"so how do you expect me , to live alone with just me ?"
i remember reading it on someone's blog - "if i could be anything , i would love to be a brilliant idea " - i was so captivated by the thought , before my mind got occupied with other lesser things.....
so how would it be , if i could actually be one amazing idea ??
wonderful i think
"an idea , can change your life " (98, a a , 431 , 25 ) -- as i mentally hum the idea advertisement jingle , i think about AN IDEA.
it does'nt strike - my mind does not light up , i do not flex my fingers , forcing my face into a jubiliant expression ....... i love to read what other people write on their blogs - if they are very brilliant , i am very awed , but unfortunately due to certain personal drawbacks , i spiral into my idealess existence - how i never come up with anything remotely brilliant , how i am sure , i never inspire any stroke of brilliance.
when it gets too much , and there is quiet all around , i come here and i try to write - about something that would inspire someone , something that is perfect and beautiful ...... i never succeed.
the blog new post page takes years to open , i start getting impatient - i destroy the quiet by plugging my earphones , and open a new word document --- somehow, i dont like writing on the word document , this sanctioned writing space, which has several options to facilitate my writing , takes away from the brilliance , the beauty of writing --- and beauty is what i seek.
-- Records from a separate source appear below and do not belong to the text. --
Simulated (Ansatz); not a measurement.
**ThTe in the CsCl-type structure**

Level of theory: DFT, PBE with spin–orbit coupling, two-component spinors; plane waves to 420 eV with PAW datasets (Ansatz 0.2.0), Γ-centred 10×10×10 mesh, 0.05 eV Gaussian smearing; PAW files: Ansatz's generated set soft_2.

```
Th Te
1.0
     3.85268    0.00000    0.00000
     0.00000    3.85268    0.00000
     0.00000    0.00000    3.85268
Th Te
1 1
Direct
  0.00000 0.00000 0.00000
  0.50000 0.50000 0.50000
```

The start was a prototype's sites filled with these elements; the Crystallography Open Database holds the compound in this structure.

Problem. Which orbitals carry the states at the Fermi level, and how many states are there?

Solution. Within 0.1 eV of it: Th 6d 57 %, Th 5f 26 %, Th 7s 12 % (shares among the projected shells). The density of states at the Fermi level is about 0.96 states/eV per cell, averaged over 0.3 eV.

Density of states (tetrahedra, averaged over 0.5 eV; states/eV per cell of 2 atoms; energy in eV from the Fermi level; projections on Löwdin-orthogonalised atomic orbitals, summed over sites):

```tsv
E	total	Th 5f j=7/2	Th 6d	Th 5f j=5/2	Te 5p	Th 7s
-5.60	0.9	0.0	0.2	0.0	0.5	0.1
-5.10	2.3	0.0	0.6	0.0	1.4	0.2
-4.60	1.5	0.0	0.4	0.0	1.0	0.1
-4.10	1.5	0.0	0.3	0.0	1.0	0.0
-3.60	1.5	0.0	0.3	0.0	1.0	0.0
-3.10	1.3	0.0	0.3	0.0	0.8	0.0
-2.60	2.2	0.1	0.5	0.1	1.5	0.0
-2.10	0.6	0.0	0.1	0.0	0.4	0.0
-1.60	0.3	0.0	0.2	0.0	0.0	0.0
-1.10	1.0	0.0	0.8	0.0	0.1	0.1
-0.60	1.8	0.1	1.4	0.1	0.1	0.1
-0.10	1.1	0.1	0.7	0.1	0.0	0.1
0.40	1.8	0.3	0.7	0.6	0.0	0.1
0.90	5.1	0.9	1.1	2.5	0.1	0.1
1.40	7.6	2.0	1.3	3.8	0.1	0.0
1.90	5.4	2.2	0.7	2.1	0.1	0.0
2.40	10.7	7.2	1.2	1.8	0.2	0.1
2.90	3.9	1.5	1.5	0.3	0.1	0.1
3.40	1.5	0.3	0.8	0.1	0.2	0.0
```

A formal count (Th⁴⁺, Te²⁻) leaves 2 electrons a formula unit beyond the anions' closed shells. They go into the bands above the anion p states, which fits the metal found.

aah-- the blogger opened at last - i hastily copy paste what i have written till now , and i dont read through it again , because it never makes the same sense it made two seconds ago.....
i am listening to a stupid song -- i want to remember what prompted me to download it ...i start enjoying its inane poppy beats.... aah , thats why .
what was i talking about ? oh , being an idea - but , ideas never happen to me , ideas never inspire me - apart from those fleeting moments when they blind me.
sometimes , i want to stop thinking about myself , as a person - and think of myself as a self-existing spark of brilliance..... i burn brighter than a firefly - i burn , and i burn brighter, and this burning is the creative fire that purges and excites me....
fire burning .... fire burning..... destroyed the potential of the fire.
no i cannot exist as a burning spark of brilliance - says my head , as it shakes a little to a stupid song - and talks about calling 911.
if only, i could stick to one idea, then i guess i could be inspired.
somehow , even though what i write may never inspire anyone , as others inspire me , it may not be read with the earnest devotion i read brilliance , it may never even be enjoyable -- the process of coming up with it , has made me happier - has made me , ABOVE AVERAGE.
just then , a nice song starts on my phone -- and my mind , feels intellectual at liking the nice song , for it is another one of those things that make it feel brilliant.
idea or not -- stupid lyrics of crooner stuff -- i LIKE MYSELF :))
with this comforting thought , i will press send. even , if everybody else , refuses to like me.